In the 1800’s it was common for people to name their children after famous people, friends, and neighbors, in addition to family members. Sheshequin Universalist Society member W. H. H. Gore, born in 1835, was named after military hero and future (1840) president William Henry Harrison. Orrin Day Kinney, a grandson of Joseph Kinney, was probably named after Orrin Day, a merchant from Catskill, N. Y., who supplied goods to innkeepers in the Valley in the early 1800s.
Local children were named after Sheshequin Society members Orson Rickey (Orson Rickey Forbes), Obadiah Gore (Obadiah Gore Spalding), Newcomb Kinney (Newcomb Kinney Spalding), and Avery Gore (Avery Gore Kinney).
One of the few Sheshequin Society women honored with a namesake who was not related to her (at least not closely related – almost everyone was related by blood or marriage!) was the Rev. Myra Kingsbury.

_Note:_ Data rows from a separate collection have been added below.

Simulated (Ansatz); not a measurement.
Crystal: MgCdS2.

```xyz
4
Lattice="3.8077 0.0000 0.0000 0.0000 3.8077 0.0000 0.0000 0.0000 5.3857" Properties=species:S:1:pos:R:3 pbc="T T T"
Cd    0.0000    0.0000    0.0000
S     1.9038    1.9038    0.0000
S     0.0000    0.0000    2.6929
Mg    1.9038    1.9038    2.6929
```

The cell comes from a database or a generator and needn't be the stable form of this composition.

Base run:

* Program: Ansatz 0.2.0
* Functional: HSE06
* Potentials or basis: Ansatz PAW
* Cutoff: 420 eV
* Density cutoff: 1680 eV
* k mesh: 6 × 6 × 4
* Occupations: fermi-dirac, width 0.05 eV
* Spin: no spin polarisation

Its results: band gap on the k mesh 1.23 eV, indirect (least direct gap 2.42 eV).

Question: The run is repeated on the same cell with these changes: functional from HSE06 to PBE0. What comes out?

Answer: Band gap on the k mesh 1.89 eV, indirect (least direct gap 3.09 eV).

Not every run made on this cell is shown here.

Myra Kingsbury was the daughter of Lemuel and Sallie Kingsbury, and a granddaughter of Joseph and Anna Kingsbury. She was born in 1847 and grew up on the family farm in Sheshequin. In 1879 she was the superintendent of the Sunday school at the church. She was encouraged to enter the ministry by the Rev. Dr. William Taylor, the minister at the Towanda Universalist Church.
In the spring of 1880, Sheshequin’s half-time minister resigned, and Myra Kingsbury agreed to fill in, preaching every other Sunday. By the end of that year, she had accepted a call to a congregation in Vermont. She was ordained in 1881 and served congregations in Vermont and Maine until 1896, when failing health led her to return home to Sheshequin.
Her namesake, Myra Kingsbury Fish, was born in 1880, the year that Myra Kingsbury began preaching in Sheshequin. Myra Fish was the youngest child of Lloyd and Lucy Fish. Lloyd and Lucy were third-generation Sheshequin Universalists: Lloyd was a grandson of the Rev. Moses and Mary Park, and Lucy was a granddaughter of Avery and Lucy Gore.
Myra Fish served as Secretary of the Society’s “Young People’s Organization” in 1898 and 1899. In 1899 she married Richard VanDuzer, Jr.; they eventually settled in Los Angeles.
By all accounts, the Rev. Myra Kingsbury was respected by the congregations she served. The naming of a child after her is evidence of the high esteem in which she was held by her parishioners.